No. 16.
JOHN OF NASSAU, COUNT OF NASSAU SIEGEN; HIS WIFE AND FAMILY.
The Count and Countess are seated side by side in a large vestibule; he is richly dressed, and wears the collar of the Golden Fleece; a dog at his feet. On the lap of the Countess lies a small spaniel, and at her side leans her son, in a red dress. Three daughters, in different-coloured frocks, stand together; the eldest holds a rose.
BORN 1583, DIED 1638.
By Vandyck.
HE was surnamed the Junior, son of Count John of Nassau Siegen by his wife, Margaret de Waldeck. He began public life in the service of the Archbishop of Cologne, and afterwards entered that of the United Provinces, in which he fought against Spain. But the Count considered that he was slighted, and his merits not duly appreciated by the Government, and in disgust he renounced the Protestant faith in 1609 (or 1613), at the Hague, where he published an explanation of the motives which led him to embrace the tenets of the Church of Rome. He moreover transferred his military services to the Emperor of Germany, Ferdinand II., the sworn enemy of the Protestants, the adversary of the unfortunate King of Bohemia, of Gustavus Adolphus, and all the heroes of the Reformed religion in the early part of the Thirty Years’ War. In 1620, when the Stadtholder, Frederic Henry, was besieging Bois-le-Duc, the Count of Nassau Siegen (his kinsman) invaded Holland at the head of eight or ten thousand men, and took the town of Amersfoort. The following year, in command of a small army, he encamped in the neighbourhood of Rynberg, and did all in his power to prevent his brother William from crossing the Rhine between Broek and Orsoy. In this attempt he was defeated, wounded, and carried prisoner to Wesel, where, we are told, his brother frequently visited him during his captivity. When his wounds were cured, Count John purchased his freedom with the sum of ten thousand rixdollars; but he narrowly escaped being taken prisoner a second time, in a naval engagement with the Spaniards. This was at Mosselkreek (the Creek of Mussels), where his vessels were stranded, and he lost a considerable number of men. The Dutch on this occasion gave him the derisive title of Mussulman. In 1637 he made an unsuccessful attempt to surprise Rynberg; and in 1638 death put an end to his adventurous, but by no means blameless, career.

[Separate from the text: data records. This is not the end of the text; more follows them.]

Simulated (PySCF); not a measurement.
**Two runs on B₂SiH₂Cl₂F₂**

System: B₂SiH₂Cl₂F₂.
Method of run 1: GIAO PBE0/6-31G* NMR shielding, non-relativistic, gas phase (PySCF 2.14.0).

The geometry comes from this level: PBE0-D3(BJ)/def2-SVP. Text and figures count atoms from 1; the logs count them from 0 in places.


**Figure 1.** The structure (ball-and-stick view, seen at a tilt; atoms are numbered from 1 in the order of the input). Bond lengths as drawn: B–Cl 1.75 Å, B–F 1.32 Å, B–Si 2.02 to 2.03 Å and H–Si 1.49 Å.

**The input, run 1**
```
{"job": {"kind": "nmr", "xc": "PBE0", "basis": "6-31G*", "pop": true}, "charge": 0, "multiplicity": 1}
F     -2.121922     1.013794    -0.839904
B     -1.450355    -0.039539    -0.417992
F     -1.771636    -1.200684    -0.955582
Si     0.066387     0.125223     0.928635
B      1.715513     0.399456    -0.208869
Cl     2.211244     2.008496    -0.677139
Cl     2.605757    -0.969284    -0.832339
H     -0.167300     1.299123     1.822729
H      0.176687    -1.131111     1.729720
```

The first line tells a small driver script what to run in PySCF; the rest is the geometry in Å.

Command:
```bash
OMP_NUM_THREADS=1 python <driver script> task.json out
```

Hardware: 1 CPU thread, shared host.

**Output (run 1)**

It is impossible to look on Vandyck’s splendid picture without experiencing a feeling of profound regret that a brave and able soldier, a man of so imposing a presence, and so noble a bearing, should have renounced the faith for which numerous members of his family had fought and bled, and drawn his sword against his native land in the service of an alien sovereign. The proud order of the Golden Fleece which hangs round his neck seems but a poor distinction when we remember the circumstances by which it was obtained. In 1618 he had married Ernestine, daughter of Lamoral, Prince de Ligne, by whom he had one son and three daughters:—
John Francis Desideratus, Prince of Nassau Siegen, Knight of the Golden Fleece, and Spanish Governor of Guelderland in 1688. He had three wives: first, Johanna Claudia, daughter of John, Count of Köningseck, who died in 1664; second, Eleanor Sophia, daughter of Hermann Fortunatus, Margrave of Baden, who died in 1668; third, Isabella Clara Eugenia de la Serre, alias de Montant, ‘a noble lady.’ She died in 1714. Prince John of Nassau Siegen had eleven children. He died in 1690.